Judging on the somewhat flimsy premise of popularity alone, Bank of Kigali (BK) is far and away Rwanda’s biggest Bank. However, more concrete criteria exist to rightfully assign BK this title, as it remains the country’s biggest bank based on value of total assets.
While still lagging Banque Populaire du Rwanda in market share, BK continues a strong push to firmly establish itself as Rwanda’s leading banking institution, this Friday announcing pre-tax profits of Rwf 11.5 billion for the first nine months of this year, marking a 34% rise in this category compared to last year.
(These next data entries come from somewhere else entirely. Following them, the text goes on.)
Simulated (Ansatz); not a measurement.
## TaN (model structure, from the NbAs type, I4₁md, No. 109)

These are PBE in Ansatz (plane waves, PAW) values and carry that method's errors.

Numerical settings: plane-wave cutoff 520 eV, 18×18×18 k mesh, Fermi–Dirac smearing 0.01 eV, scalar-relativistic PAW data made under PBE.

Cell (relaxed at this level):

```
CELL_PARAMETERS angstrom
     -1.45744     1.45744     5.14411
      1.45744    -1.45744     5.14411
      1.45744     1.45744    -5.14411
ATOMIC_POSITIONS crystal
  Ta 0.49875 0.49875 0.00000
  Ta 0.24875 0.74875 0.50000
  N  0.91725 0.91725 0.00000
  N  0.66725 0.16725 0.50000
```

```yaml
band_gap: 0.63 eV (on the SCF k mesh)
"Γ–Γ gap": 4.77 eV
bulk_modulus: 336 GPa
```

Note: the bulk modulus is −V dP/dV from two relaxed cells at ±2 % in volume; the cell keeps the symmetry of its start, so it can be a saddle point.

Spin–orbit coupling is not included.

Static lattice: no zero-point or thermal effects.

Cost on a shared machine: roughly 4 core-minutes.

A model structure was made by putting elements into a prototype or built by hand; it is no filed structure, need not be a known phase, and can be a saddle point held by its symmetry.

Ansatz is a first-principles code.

The aforementioned profits were driven mainly by higher Net Interest Income, which rose to 15.8 billion francs from 11.6 billion in the first nine months of 2011, according to a statement released by the bank.
The improved pre-tax figures have been precipitated by various innovations and an aggressive marketing campaign by the bank to attract more clientele, including diversifying into ‘stockbroking’ and venturing into mobile banking.
Bank of Kigali established a wholly-owned subsidiary to offer brokerage services and launched five mobile banking vans to reach more isolated customers in the far corners of the country.
BK CEO James Gatera also underscored that the bank has received approval to start ‘branchless’ agency banking and has already recruited 300 agents.
Total assets were up 14 percent to 311.6 billion francs, while gross loans were up by close to a third at 172 billion francs.
The bank also has plans to expand by opening limited banking facilities in Kenya this year and Uganda in the near future.